In this case study we describe a web service for automated moderation of instagram spam comments. We will explore the different strategies that spammers use to evade detection algorithms, show how AI algorithms can successfully learn these tricks, and explain how this information can be easily handled using a web dashboard.
Comment spam
One of the first steps of every machine learning journey is gathering data to train and evaluate the analysis algorithms. When trying to programmatically manage Instagram comments, we are faced with three main alternatives: Consuming the official Graph API, scraping the web application, or sending requests to the Private API.
Instagram, as other Meta products, provides an official API called the Graph API. This API enables managing an account for which you have obtained an access token, however, this approach is too restrictive for fighting spam effectively. The main shortcoming of the Graph API is that developers need permission from the creator of a post to download its comments, this permission comes in the form of “An access token from a User who created the IG Media object, with the following permissions: instagram_basic, pages_show_list, pages_read_engagement”. This restriction shouldn't be a problem when moderating the account of a client that wants to use our service, however, it becomes a real issue for tracking spam campaigns on other users. Since spam is continuously evolving, spam filters are usually built using spam messages targeting any user in a platform and; because of this, we would have to ask permission to each user we want to read comments from, so the Graph API is not a good candidate for publicly monitoring spam.
Another common option for retrieving social media data is web scraping. Popular scrapers such as Selenium can be used to retrieve websites and interact with them. This enables crawling social networks such as Instagram by programmatically handling web forms. However, web scraping can be a less reliable method for retrieving social media data, as Instagram can make small tweaks to the layout and render the scraping bot useless. One clear example of this, are the anti-adblock measures that Facebook has implemented in recent years. These systems create different HTML tags to fool the filtering rules of popular ad-blockers. This makes web scrapers incredibly difficult to maintain, as it requires developers to continuously update the bot to keep up with the platform’s tweaks.
One third option is using the API that the website and mobile applications consume. Instagram's Private API is a set of endpoints that are not publicly documented, but developers can use to retrieve data from the social network. This Private API is the same API that the web and mobile apps consume to get stories, posts, and comments, so it seems like a good candidate. There's one issue though, using this API directly goes against Instagram’s terms of service, and they may try to block developers that try to use it.
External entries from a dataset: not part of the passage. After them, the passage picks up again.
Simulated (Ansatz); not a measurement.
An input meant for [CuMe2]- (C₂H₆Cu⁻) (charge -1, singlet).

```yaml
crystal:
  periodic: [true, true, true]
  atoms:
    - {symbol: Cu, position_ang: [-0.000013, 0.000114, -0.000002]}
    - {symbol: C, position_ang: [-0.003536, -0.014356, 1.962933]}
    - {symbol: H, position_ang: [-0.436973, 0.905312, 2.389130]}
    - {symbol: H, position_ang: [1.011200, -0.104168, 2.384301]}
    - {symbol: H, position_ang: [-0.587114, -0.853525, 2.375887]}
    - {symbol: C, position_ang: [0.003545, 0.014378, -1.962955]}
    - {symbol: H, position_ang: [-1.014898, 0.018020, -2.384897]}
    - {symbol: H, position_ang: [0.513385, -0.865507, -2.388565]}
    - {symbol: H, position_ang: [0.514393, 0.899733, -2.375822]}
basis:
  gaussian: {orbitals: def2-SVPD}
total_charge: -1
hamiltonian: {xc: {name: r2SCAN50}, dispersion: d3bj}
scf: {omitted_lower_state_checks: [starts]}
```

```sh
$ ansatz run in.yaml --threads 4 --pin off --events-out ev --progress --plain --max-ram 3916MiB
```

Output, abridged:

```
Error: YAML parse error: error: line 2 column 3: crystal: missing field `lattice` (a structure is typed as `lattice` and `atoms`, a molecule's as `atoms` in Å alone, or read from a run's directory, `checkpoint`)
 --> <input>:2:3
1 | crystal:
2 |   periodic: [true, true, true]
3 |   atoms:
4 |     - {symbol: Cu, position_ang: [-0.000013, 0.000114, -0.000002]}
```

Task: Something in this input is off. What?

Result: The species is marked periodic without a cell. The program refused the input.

With this information, we are left with no clear solution since the official method for accessing comment information is too restrictive, and the ones that can be used to mass download comments may get us banned. A good approach may be to use the Private API to build an initial dataset of spam comments and monitor spam campaigns, and manage individual client accounts using the official Graph API.
For this project we managed to download over 20000 comments, of which around 10% were spam. After taking a closer look at the downloaded data, we can group spam comments in four main groups: 1) Sex spam, 2) Financial spam, 3) Spiritual spam, 4) Health spam.
Sex spam, also known as adult spam, is a type of spam that is related to sexual content and adult services. Spammers often use fake profiles with photos of attractive individuals to lure users into visiting their sites or sharing personal information. In order to gain the attention of their victims, spammers often post suggestive comments on popular posts which may describe what they may be wearing, ask users to engage in their services, or include playful emojis such as these: 🍆 💦 🍑 👅. This type of spam is one of the most common on Instagram, since profile pictures are easy to steal and use to create new fake accounts to lure new victims.
Financial spam is another common type of spam that involves luring users into engaging with financial growth opportunities. These opportunities usually come in the form of investment strategies, cash giveaways, or crypto scams. In order to attract victims, scammers often post fake success stories on the comment section of popular posts and then, when the user visits their profile, they are presented a link to a fraudulent website that asks for money. The accounts that share the financial opportunity often have “crypto”, “fx”, or a similar term on their usernames, which can be used as an indicator of fraudulent activity.
spiritual spam
Health spam (fat loss viagra...)
Each of these main spam types
Manually labeled spam comments using a low threshold for spam labeling. Comments that looked like they could have malicious intent were also labeled as spam, even if one couldn’t be sure 100% without engaging with the other account.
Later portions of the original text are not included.